For hundreds of years, Japanese art and storytelling has been captivated by yōkai – supernatural monsters, demons and extraordinary household objects. In Hiroharu Itaya’s narrative handscroll ‘Night procession of the hundred demons (Hyakki Yagyô)’, these spirits come to life in a fantastic parade of mirth and mayhem, wreaking havoc on the human world.

And come to life they do – in more ways than one – through our latest work for the Art Gallery of NSW Japan supernatural exhibition. Transforming Itaya’s scroll into the Yōkai Interactive Touch Wall, we invite audiences to explore this rich supernatural world like never before.

A modern twist on historic art 

At its heart, ‘Night procession of the hundred demons’ is a ghost story. It’s a playful portrayal of long-abandoned temple objects that transform into mischeifious demons, creating chaos in a nearby village. With intricate illustrations and a sense of movement as the scroll unfolds, its goal is to entertain and delight.

Close up of Hiroharu Itaya’s narrative Japanese handscroll ‘Night procession of the hundred demons (Hyakki Yagyô)’ at the Art Gallery of NSW

You can really see the intricacy of Itaya’s yōkai in this close up of ‘Night procession of the hundred demons (Hyakki Yagyô)’.

Shown alongside this work, the Yōkai Interactive Touch Wall updates the rich stories of the Japanese supernatural for a contemporary audience. Mirroring the handscroll’s 6m length but extending its height from 30cm to 2m, the touch wall immerses visitors in a supernatural world they can not only see (through projection-based animations) but also touch (through conductive ink).
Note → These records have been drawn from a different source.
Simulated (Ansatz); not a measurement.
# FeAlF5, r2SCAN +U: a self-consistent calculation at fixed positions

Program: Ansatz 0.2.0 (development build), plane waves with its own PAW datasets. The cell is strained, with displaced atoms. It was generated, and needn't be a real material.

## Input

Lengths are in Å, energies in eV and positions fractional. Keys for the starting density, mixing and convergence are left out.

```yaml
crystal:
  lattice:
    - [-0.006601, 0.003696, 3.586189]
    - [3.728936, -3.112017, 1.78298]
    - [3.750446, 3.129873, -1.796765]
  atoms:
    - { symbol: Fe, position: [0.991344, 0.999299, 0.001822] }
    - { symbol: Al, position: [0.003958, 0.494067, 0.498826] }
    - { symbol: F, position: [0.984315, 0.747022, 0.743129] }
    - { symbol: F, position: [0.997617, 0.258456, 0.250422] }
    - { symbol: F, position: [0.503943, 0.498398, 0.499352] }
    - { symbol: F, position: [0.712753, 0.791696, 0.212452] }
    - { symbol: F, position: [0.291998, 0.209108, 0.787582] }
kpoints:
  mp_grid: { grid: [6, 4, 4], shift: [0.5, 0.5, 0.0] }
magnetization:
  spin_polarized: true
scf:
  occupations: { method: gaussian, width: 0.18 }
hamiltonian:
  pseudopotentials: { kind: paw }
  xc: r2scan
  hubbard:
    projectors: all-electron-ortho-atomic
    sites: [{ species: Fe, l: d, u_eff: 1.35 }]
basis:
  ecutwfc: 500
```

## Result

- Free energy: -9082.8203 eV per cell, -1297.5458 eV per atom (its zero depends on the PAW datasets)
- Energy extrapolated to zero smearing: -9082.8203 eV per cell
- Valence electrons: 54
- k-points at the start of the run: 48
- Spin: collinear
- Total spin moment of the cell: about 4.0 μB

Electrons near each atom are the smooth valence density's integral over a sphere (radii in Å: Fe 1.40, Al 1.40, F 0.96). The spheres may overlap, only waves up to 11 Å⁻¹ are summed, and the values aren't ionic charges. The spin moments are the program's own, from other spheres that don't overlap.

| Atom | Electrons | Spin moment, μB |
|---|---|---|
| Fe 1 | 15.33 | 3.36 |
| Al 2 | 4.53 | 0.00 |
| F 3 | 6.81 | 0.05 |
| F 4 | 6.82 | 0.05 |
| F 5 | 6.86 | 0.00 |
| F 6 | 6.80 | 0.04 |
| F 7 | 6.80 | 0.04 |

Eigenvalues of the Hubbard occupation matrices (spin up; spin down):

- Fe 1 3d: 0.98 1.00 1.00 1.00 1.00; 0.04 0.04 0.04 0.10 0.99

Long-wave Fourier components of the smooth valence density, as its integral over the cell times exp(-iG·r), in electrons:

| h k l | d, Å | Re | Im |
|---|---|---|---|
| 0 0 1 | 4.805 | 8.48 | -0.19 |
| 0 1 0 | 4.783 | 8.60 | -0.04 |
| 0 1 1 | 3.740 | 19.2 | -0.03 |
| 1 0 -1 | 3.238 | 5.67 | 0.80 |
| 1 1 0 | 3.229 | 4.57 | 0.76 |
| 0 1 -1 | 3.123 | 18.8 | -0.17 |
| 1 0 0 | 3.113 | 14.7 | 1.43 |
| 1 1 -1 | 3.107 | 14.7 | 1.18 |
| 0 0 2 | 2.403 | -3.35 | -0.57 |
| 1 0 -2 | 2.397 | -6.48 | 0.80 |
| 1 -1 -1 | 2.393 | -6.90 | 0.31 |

Close up of S1T2’s interactive touch wall for the Japan Supernatural exhibition at the Art Gallery of NSW

Our large-scale animations use motion and interaction to bring Itaya’s yōkai to life.

As our very own Chris Panzetta explains, the aim of the work was to use technology  to tell the stories of Itaya’s yōkai in a way that would resonate with and engage contemporary audiences.

“Bringing these characters to life gives audiences the opportunity to experience Itaya’s vision in a tangible, visceral way. It’s one of the many ways technology can seduce us into engaging with the heart of a story that – especially in today’s busy world – we may otherwise miss.”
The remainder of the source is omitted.